Until there is more transparency in the Belt and Road Initiative’s operation, the democratic nations of Asia and the Pacific must be wary of its influence on the region’s norms, Adam Bartley writes.
There has always been a significant level of suspicion among democratic nations when it comes to China’s Belt and Road Initiative (BRI), and for good reason.
Powerful democratic states in Asia have long sought to influence regional neighbourhoods to bolster support for, and adoption of, liberal economic policies, aiming to reward transparent economic and financial relationships while contributing to more sustainable and mutually beneficial relations among states. The BRI, to be sure, poses a threat to this.
If current international norms have explicitly discouraged and delegitimised autocratic behaviour, it would make sense for autocratic nations such as China to seek to influence their neighbourhoods to counter liberal trends and remake them in their own image.
Outwardly at least, the BRI does just this. While scholars have been right to point out that some governments have been too quick and unthinking in their criticism of the project, there are still valid concerns that need addressing.
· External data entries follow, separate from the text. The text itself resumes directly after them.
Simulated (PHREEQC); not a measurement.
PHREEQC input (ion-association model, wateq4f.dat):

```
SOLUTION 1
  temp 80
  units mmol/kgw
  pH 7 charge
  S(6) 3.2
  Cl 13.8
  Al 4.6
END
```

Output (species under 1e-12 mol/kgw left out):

In particular, the emergence of relationships of dependence between participating states and Chinese funders, notwithstanding the notable lack of transparency surrounding the BRI’s many agreements, has clouded BRI projects, strengthening accusations that Chinese loans are in some cases predatory or have primarily geopolitical ends.
In fact, it has often been the case that only after a change in government in participating states that the true circumstances of some of these opaque deals are revealed.
For instance, when the new government of Mahathir Mohamad in Malaysia undertook a feasibility study of the East Coast Railway Link (ECRL), a multi-billion-dollar BRI project, it found giant gaps in spending justifications. This caused the new Minister for Finance Lim Guan Eng to call on the China Communication Construction Company to explain the costs and ultimately reduce them by a drastic amount.
The ECRL was later caught up in the investigations into the infamous 1Malaysia Development Berhad scandal, and was even threatened with cancellation.
From a good governance perspective, where voice and accountability, rule of law, regulatory quality, political stability, and government effectiveness are considered integral to positive project outcomes, the results have been more broadly problematic.
In Sri Lanka in 2015, for example, the new government of Prime Minister Ranil Wickremesinghe was voted into office following a campaign to examine the former government’s opaque deals with China, which had led to a domestic balance of payments crisis over the Hambantota Port development project.
By 2016, Wickremesinghe was forced to extend the government’s financial outreach to Beijing to service the debt from non-performing loans, having no alternative option.
Elsewhere, guarantees that projects meet their broader justifications have often run aground. In Pakistan, for instance, the China-Pakistan Economic Corridor has caused considerable dilemmas for the government in Islamabad. Soaring debt, unprofitable projects, and unfavourable equity stakes to Chinese firms have discredited the rationale for partnership.
Many projects have employed Chinese labour and machinery, creating as a result few local jobs, while most of the profits are repatriated to China. Excess costs in the billions are often incurred as a result of insufficient planning.
The Qasim and Sahiwal power plants, for example, have cost a further $1.8 billion than was projected due to tariffs, and further examination of the flagship projects in Pakistan (Gwadar Port and Gwadar Free Zone) reveals significant fluctuations in loan rates, in some cases exceeding 13 per cent.
Meanwhile, special privileges for the China Overseas Port Holding Company of a 40-year lease with a 91 per cent share in profits and a 23-year exemption from most taxes, have caused further headaches.
Clearly, the rationale for these projects – to establish a base for Pakistan’s industrial growth – has not been achieved, thanks in part to exorbitant tariffs, high electricity prices, and generous tax breaks for Chinese companies.
As these examples illustrate, non-transparency has often led to an abandonment of responsible credit lending principles, as established by the OECD and the Paris Club of global creditors. The United Nations’ Principles of Promoting Responsible Sovereign Lending and Borrowing, to which China is committed, has been similarly neglected.
In more tangible terms, this means a loss of evaluation and reporting mechanisms, post-disbursement audits, stated borrowing objectives, and a loosening of accounting norms, all of which have contributed to BRI project troubles and the erosion of democratic governance mechanisms more broadly.
And what does this mean for the region’s norms? In short, the splintering of aid and development into bilateral relationships has undermined regulatory bodies and left governments dependent on powerful neighbours. If the BRI continues to expand, it could lead to the further adoption of authoritarian control in the region, impacting countries where minor reductions in liberal norms are registered the most.
At the very least, these trends in BRI practice have strengthened some nations’ obligations to and dependencies on China, and it can now actively pull strings to exploit disagreements, weaken democratic institutions, and divide voices on key national priorities.
Until such issues are addressed more broadly, international repudiation of Chinese President Xi Jinping’s signature foreign policy will continue.